King of Philadelphia: Ryan Howard

10 Jul

As stated previously, Ryan Howard was set to participate in the Home Run Derby tonight… and he just became the second Phillie in a row (Bobby Abreu won it in 2005) to win the damn thing, besting New York Met David Wright in the finals. He had several magestic home runs, a few traveling over 450 feet out of the ballpark and into the river. He also pelted the ESPN broadcast tent with several dingers, getting as close as 8 feet or so to hitting the booth. It was a tremendous night for Ryan and his family, and far more exciting than the All-Star game will be. Great job Ryan, and carry it into the 2nd half of the season.

Does this count as a win over the Mets?


2 Responses to “King of Philadelphia: Ryan Howard”

  1. asoc July 12, 2006 at 12:14 pm #

    Nice to see one of the young guns win this thing, maybe he’ll even be able to defend his crown next year. That’s part of the problem with this thing though; how could Abreu not be around to defend his title from last year!? Also the fact that the derby lasted as long as the all-star game itself is not a good thing. I’ve got some interesting ideas on how to spruce this event up on my blog: .

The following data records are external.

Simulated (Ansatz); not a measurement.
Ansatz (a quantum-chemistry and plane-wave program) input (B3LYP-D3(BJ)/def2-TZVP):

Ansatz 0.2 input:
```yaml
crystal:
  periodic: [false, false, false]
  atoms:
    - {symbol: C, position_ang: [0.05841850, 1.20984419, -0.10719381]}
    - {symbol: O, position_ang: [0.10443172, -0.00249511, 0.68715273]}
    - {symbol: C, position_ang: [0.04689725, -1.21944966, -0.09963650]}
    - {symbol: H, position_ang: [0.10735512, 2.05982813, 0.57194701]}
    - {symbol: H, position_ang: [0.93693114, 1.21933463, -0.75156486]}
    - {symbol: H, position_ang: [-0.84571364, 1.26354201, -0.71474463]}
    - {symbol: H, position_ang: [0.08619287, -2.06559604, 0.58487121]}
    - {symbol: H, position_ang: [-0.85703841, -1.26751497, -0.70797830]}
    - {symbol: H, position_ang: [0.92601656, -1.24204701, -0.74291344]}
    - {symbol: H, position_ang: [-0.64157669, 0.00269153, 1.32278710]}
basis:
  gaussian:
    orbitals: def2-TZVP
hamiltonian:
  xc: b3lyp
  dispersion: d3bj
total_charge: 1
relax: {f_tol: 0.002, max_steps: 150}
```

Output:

  1. I’ve Made a Huge Tiny Mistake » Ryan Howard Hits ‘Em To All Fields - August 18, 2006

    […] He certainly does. He’s already been crowned the King of Philadelphia and he’s just damn good, but the way he hits the big shots is so unique because of how he sprays them everywhere in the stands. Check out the the spray chat below, from Hit Tracker Online, which shows where all of his homers landed. He obviously hits more than half of his homers to left and left-center, but that is likely to change some next year. He’s already started pulling some for moon shots. And when I say moon shots, I mean it. He averages almost 405 feet of ‘true distance’ on each slam, and hit the longest homer in all of baseball this year when he slammed it over the batter’s eye in Philadelphia. That one went 491 feet in ‘true distance’. Simply sick if you think about it. Even sicker when one recounts how quick the ball actually traveled those 491 feet. […]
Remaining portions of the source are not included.